Eric C. Chaffee (Toledo) & Karie Davis-Nozemack (Georgia Tech), Corporate Tax Avoidance and Honoring the Fiduciary Duties Owed to Corporation and Its Stockholders, 58 B.C. L. Rev. 1425 (2017):
Corporate tax avoidance is a pressing issue of both national and international concern. In recent years, the tax strategies of Apple, Facebook, Pfizer, Starbucks, and numerous other corporations have reminded the public that firms regularly undertake highly aggressive tax strategies to minimize their corporate taxes. Corporations often claim that they are legally required to engage in these aggressive strategies. But this article proves that claim is utterly and completely incorrect when based upon the fiduciary duties owed to the corporation and its stockholders.
Directors and other corporate managers often look to the classic case of Dodge v. Ford, which is ubiquitous in corporate law from the classroom to the boardroom to the courtroom, as a North Star that guides them toward and defines their fiduciary duties to the corporation and its stockholders. In Dodge, the court held, “A business corporation is organized and carried on primarily for the profit of the stockholders. The powers of the directors are to be employed for that end.” This holding, which the authors of this article will refer to as the “Dodge mandate,” has been interpreted by many directors and other corporate managers not only as a decree to relentlessly seek profit, but as an absolute edict to maximize profits, even if it means hurting society, damaging the environment, or destroying anything standing in the corporation’s path.
The problem is that this interpretation of the Dodge mandate is wrong. This mandate requires only that directors and other corporate managers run the corporation “primarily for the profit of the stockholders,” which leaves room for other secondary considerations. Beyond that, many limitations on the Dodge mandate exist, including the business judgment rule, which gives directors and other corporate managers substantial discretion in running the corporation. The Dodge mandate, while offering general guidance as to how a corporation should be run, i.e. “primarily for the profit of the stockholders,” utterly fails to offer guidance in assessing any specific analysis. As a result, other doctrines are needed to resolve these issues. This article discusses some of the doctrines, including corporate social responsibility, sustainability, and economics, that should be employed to protect society from the damage that tax avoidance can create. It concludes that while some minimal amount of tax avoidance may be acceptable that very aggressive forms of tax avoidance should be avoided.

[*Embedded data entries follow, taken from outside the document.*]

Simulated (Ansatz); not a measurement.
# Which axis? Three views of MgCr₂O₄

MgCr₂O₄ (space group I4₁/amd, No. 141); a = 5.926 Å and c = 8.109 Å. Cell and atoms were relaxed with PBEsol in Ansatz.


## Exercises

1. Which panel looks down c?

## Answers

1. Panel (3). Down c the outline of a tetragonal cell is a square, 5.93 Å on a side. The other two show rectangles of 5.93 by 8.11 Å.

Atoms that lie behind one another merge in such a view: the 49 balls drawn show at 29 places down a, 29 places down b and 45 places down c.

Currently, a glaring and unacceptable gap exists in the tax law scholarship regarding the application of the fiduciary duties owed by directors and other corporate managers to tax avoidance strategies. While substantial legal and ethical literature exists exploring the metes and bounds of fiduciary duties in the corporate context, this literature has not been applied to questions of tax avoidance. This article fills that hole.